Compare RDF Models

A common requirement of (collaborative) modeling work is the ability to compare one version of an RDF model (or file) with a previous version. Doing this with conventional mechanisms such as file diff tools is usually insufficient, because the serialization of RDF files may change with each iteration.

If you want to use text-based diff tools such as those built-into the Eclipse context menu (right-click on a file in the Project Explorer and use Compare with) then you should save your file in Turtle, as TopBraid produces a very reliable Turtle serialization.

In addition to the text-based comparison, TopBraid Composer also introduces a structural comparison tool that is fully aware of RDF syntax, as described in the following sections.

Running the Diff Tool

If you want to compare the currently open model with some other file in your workspace, go to Model > Compare current RDF model with.... This will ask you to select the other (old) version of the file. After you have selected the file, TopBraid's diff engine will execute and create and open a diff file which you can then browse to analyze the differences.

The most common way to display the results is to use Run SPARQL query from SPIN template... which is both in the main tool bar and main menu. Select diff:ShowAllDiffs to get a list of changes such as the one shown below. Click on any item to navigate to the resource that has changed.

Note that you can also use this diff tool from SPARQLMotion, using the sml:Diff module.

Understanding the Diff Ontology

The result of the diff algorithm is a collection of instances of a dedicated diff ontology (http://topbraid.org/diff). You can typically find this diff ontology in your workspace under the TBC folder of the default project.

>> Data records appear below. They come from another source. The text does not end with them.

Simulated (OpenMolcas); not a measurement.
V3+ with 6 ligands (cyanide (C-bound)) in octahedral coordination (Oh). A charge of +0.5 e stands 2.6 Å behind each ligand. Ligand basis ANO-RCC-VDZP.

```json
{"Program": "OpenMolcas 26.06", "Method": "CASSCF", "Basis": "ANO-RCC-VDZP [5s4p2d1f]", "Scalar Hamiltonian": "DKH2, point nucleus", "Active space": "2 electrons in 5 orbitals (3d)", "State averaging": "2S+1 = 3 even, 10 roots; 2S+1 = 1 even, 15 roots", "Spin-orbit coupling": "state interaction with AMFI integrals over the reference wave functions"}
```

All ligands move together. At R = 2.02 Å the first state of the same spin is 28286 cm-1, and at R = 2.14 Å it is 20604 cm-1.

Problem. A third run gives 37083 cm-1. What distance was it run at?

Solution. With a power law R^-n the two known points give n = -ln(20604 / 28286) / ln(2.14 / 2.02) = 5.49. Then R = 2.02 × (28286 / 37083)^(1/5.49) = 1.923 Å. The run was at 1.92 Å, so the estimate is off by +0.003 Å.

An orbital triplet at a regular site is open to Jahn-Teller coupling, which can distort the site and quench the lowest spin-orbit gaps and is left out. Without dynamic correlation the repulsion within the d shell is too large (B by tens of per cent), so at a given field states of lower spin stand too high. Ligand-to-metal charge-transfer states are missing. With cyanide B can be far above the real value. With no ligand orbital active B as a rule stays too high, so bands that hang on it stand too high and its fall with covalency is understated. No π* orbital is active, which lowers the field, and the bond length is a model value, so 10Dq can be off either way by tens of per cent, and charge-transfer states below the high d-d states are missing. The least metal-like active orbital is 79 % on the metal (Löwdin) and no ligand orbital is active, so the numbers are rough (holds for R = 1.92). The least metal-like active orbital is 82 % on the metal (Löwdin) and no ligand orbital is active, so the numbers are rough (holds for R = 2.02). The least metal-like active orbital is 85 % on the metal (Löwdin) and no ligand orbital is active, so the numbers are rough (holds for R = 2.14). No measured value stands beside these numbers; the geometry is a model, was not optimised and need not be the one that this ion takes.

The class diff:Diff has subclasses for the two kinds of diffs that are supported:

Added/DeletedTripleDiffs represent changes to triples that do not involve blank nodes
Added/DeletedBlankNodeDiffs represent changes to triples that have a blank node as their object

Each instance of these classes represents a single change. Blank nodes are treated differently, because the identifiers of blank nodes change with each serialization. Instead of attempting a structural comparison of blank nodes, our algorithm simply compares the string rendering, which works fine for the most common cases such as OWL restrictions.

Details of each diff object are stored in properties such as rdf:predicate and these details can be queried or further processed using a whole range of RDF-based tools, in particular SPARQL.

The Diff Engine

TopBraid's Diff engine is entirely declarative and can be modified or extended to get customized output. The various diff classes have SPARQL queries attached to them via diff:rule. These queries are called by the engine to create the instances of this class. The GRAPH keyword of SPARQL is used to query the old graph versus the new graph. If you want to add your own kinds of diff outputs, then simply add such diff:rules.

The second step of the Diff engine is to call all spin:rules for the constructed instances of the diff classes. These rules can be used to post-process the raw output from the first step, e.g. to create human-readable labels. The same mechanism can be used to create higher-level diff objects from the lower-level triple change objects.

You can modify the diff.ttl file in your workspace to adjust the behavior of the diff engine for your needs.